Solar System Objects

The Rapid ASKAP Continuum Survey (RACS) can be used to search for radio sources that vary over time-scales of minutes, days, months or even years. Since the survey can be repeated on relatively short time-scales compared to historical surveys it can also detected sources that notably change position over these time-scale. While completing the first epoch of RACS we ended up following in the paths of the ancients and re-discovered a couple of local favourites which are compiled in the images below. Planets, the name itself derived from an ancient Greek word meaning “wanderers”, move across the sky and so can appear as transients.

Mercury lives in the fast lane and would normally be blurred over the course of a 15 minute RACS observation but when tracked we have just enough sensitivity to detect this tiny planet.

Venus is a fast mover but also bright – in this instance we see the trail as it moves relative to the background sky in just 15 minutes.
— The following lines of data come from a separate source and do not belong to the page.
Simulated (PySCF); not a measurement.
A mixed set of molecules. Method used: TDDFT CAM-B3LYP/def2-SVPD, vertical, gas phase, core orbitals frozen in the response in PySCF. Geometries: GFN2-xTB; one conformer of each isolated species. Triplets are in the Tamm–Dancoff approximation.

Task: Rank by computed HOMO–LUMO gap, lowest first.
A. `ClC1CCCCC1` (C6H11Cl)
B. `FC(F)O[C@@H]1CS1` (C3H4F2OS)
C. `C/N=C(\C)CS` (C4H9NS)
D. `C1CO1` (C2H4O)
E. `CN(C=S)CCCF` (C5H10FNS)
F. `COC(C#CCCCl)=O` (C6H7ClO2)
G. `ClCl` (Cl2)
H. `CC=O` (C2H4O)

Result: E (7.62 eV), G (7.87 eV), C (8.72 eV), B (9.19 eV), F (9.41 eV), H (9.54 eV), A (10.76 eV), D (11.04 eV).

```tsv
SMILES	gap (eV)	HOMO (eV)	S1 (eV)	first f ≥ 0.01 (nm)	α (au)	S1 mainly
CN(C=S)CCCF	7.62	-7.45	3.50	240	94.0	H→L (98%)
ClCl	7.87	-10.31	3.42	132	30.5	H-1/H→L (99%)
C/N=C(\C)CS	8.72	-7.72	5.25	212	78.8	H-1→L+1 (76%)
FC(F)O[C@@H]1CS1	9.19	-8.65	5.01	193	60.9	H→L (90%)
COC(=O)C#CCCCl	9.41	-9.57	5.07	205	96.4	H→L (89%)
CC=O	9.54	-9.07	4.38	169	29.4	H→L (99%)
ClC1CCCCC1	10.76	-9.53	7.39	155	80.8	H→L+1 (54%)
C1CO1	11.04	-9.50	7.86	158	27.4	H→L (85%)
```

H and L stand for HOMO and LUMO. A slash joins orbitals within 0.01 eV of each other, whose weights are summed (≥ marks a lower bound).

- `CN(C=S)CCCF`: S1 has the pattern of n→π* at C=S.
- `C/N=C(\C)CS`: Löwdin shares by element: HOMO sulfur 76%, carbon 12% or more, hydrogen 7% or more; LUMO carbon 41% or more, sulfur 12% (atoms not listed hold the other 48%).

The Moon, also a fast mover, is big, bright, and rather annoyingly masks out background sources. In contrast, the outer planets take a more leisurely approach to their wanderings and appear as transients over periods of months.

When we look at Jupiter at radio wavelengths what we actually see are its radiation belts – these appear as emission on either side of the planet.

Saturn appears as a simple dot because, unlike in optical, radio doesn’t see the ring.

Mars was on the other side of the Solar System when it was observed with RACS and is only just barely detectable as a slightly blurred object.

Uranus and Neptune, while they were within the field of view of a number of RACS observations, were too weak to be detected.